Cellar Extractor

A Python library for extracting CELLAR case law data from EUR-Lex.

This library contains functions to get CELLAR case law data from the EUR-Lex SPARQL endpoint and enrich additional information from InfoCuria and CELLAR item sources.

Version

Python 3.9+

Tests

CI: the badge above tracks the default supported test workflow
Coverage: the badge above tracks the default local test suite coverage snapshot

Contributors

_{Pranav Bapat}

_{Piotr Lewandowski}

_shashankmc

_gijsvd

_venvis

_{davidwickerhf}

How to install?

pip install cellar-extractor

What The Project Does

cellar-extractor builds enriched EUR-Lex / CELLAR case-law datasets.

It starts from CELLAR metadata and then enriches:

citation edges
summaries and keywords
full text
sector-specific metadata
graph-ready node/edge projections

The extractor is currently centered on:

sector 6 case law: CJEU-style material via InfoCuria
sector 8 case law: mixed / national-case-law material via CELLAR RDF + item downloads

The main workflow has two stages.

get_cellar(...)
- fetches the base CELLAR corpus
- returns CSV-like dataframe output or JSON-like dictionary output
get_cellar_extra(...)
- enriches that corpus with citations, full text, summaries, keywords, provenance, and missing-data flags

The citation graph is now extracted through the public CELLAR SPARQL endpoint. Legacy EUR-Lex SOAP webservice support is kept only for validation tests and is not part of the production path anymore.

Data Sources By Type

Need	Source
Base corpus metadata	CELLAR SPARQL
Citation edges (`citing`, `cited_by`)	CELLAR SPARQL
Sector 6 full text and structured metadata	InfoCuria
Sector 8 full text and summaries	CELLAR RDF + downloadable `item` manifestations
Legacy citation comparison only	EUR-Lex SOAP webservice

Quick Start

1. Fetch Base CELLAR Metadata

import cellar_extractor as cell

df = cell.get_cellar(
    save=False,
    file_format="csv",
    sd="2025-01-01",
    ed="2025-01-31T23:59:59",
    max_ecli=100,
)

Returns a dataframe with base metadata such as CELEX, ECLI, type, dates, and subject-matter-related fields.

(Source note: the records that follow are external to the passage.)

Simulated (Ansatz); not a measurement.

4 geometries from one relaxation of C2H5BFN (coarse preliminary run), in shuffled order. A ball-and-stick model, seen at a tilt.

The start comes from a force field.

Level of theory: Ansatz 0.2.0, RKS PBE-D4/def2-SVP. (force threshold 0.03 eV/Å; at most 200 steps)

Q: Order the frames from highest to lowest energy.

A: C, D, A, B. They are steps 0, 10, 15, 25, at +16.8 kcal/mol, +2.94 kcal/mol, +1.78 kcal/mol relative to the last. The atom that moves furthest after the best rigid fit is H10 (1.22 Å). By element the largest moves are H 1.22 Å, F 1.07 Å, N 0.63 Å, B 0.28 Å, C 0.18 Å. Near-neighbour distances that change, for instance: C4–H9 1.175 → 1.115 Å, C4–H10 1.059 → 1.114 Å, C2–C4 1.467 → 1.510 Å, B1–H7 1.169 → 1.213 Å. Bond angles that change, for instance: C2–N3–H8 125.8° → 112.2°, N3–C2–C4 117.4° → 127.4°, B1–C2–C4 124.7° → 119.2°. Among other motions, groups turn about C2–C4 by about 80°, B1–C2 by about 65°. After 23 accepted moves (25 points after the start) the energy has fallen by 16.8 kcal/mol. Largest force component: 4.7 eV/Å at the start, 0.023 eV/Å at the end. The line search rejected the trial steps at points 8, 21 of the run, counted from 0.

You can also save explicitly to a custom path instead of the default data/ location:

cell.get_cellar(
    save=True,
    file_format="csv",
    sd="2025-01-01",
    ed="2025-01-31T23:59:59",
    output_path="exports/cellar_january.csv",
)

2. Fetch The Enriched Dataset

import cellar_extractor as cell

extra_df, fulltext = cell.get_cellar_extra(
    save=False,
    sd="2025-01-01",
    ed="2025-01-31T23:59:59",
    max_ecli=100,
    threads=4,
)

Returns:

extra_df: enriched dataframe
fulltext: list of JSON rows containing extracted text and provenance

You can independently control where the enriched CSV and fulltext JSON are written:

cell.get_cellar_extra(
    save=True,
    sd="2025-01-01",
    ed="2025-01-31T23:59:59",
    metadata_output_path="exports/cellar_extra.csv",
    fulltext_output_path="exports/cellar_fulltext.json",
    threads=4,
)

3. Build A Citation Graph

import cellar_extractor as cell

nodes, edges = cell.get_nodes_and_edges_lists(extra_df, only_local=True)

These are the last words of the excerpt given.